The Green Flag In America


The Honorable Hugh L. Carey, Democratic governor of the state of New York, made a speech in Dublin on April 22, 1977. After declaring himself unalterably part of “that segment of the human family called Irish,” Carey denounced extremists on both sides of Northern Ireland’s guerrilla war as practitioners of the “politics of death.”

The next day, in a newspaper interview, Governor Carey made his neutrality even more specific. He condemned the Irish Republican Army terrorists and said that they did not deserve “a nickel’s worth of support in the United States.”

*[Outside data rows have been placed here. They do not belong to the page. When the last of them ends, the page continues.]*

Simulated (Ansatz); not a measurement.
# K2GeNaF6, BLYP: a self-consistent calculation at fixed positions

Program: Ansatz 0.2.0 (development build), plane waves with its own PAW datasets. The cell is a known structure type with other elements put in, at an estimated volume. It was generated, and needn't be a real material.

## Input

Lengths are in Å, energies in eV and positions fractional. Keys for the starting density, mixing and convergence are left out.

Earlier in this century, had a Democratic politician made such a statement, he simultaneously would have announced his resignation from the party and his departure from the country. Huge rallies would have been organized to denounce him. He would have been called a “yellow dog” and a “contemptible cur”—two of the more printable epithets used to describe James Michael Curley of Boston when he said that he favored an English victory in World War I.


Instead, Governor Carey was congratulated by Senator Edward M. Kennedy. Speaking at a dinner in New York on May 18,1977, Kennedy praised Carey’s courage and urged a compromise peace in Northern Ireland. The senator from Massachusetts then paid elaborate tribute to Ireland’s Protestant heritage, citing the eleven Presidents from Andrew Jackson to Jimmy Carter who were descended from Ulster stock. Piling the heretofore unimaginable on the unprecedented, on June 8, 1977, Kennedy and Carey joined Senator Daniel Patrick Moynihan and Speaker of the House Thomas P. O’Neil to tell Secretary of State Cyrus Vance that they backed the Carter administration’s hands-off policy in Ulster.


The four most powerful Irish-American politicians in the United States were telling the government to do nothing for bleeding Ireland. It was enough to set coffins spinning in cemeteries from Boston to San Francisco. The Irish-Americans were at last publicly abandoning their century-long effort to use their political power to alter Ireland’s destiny. Gone are the days when Edward Hannegan of Indiana rose in the U.S. Senate to roar “Delenda est Britannia” (“Britain must be destroyed”) and Irish-American voters were advised to choose presidential candidates on the basis of which man hated England most bitterly. No more is seen the likes of Congressman John Finerty of Chicago, whose absorption in Ireland’s cause was all-consuming. Someone once asked him if anything of note had happened recently in Congress. “No,” Finerty said, with obvious disgust. “Nothing but American business.”

The Irish were never more than one-twelfth of the total number of Americans, a percentage which immigration from other countries reduced to 4 per cent by 1920. But they made up in political expertise what they lacked in numbers. In 1880 they elected their first mayor of New York, and in 1884 Hugh O’Brian took charge of Boston’s City Hall. By the end of the 1880’s, the Irish controlled the government of sixty-eight Massachusetts cities and towns. They managed this feat by joining the Democratic party en masse and turning it into a vehicle to satisfy a hunger for power that only the hitherto powerless could appreciate.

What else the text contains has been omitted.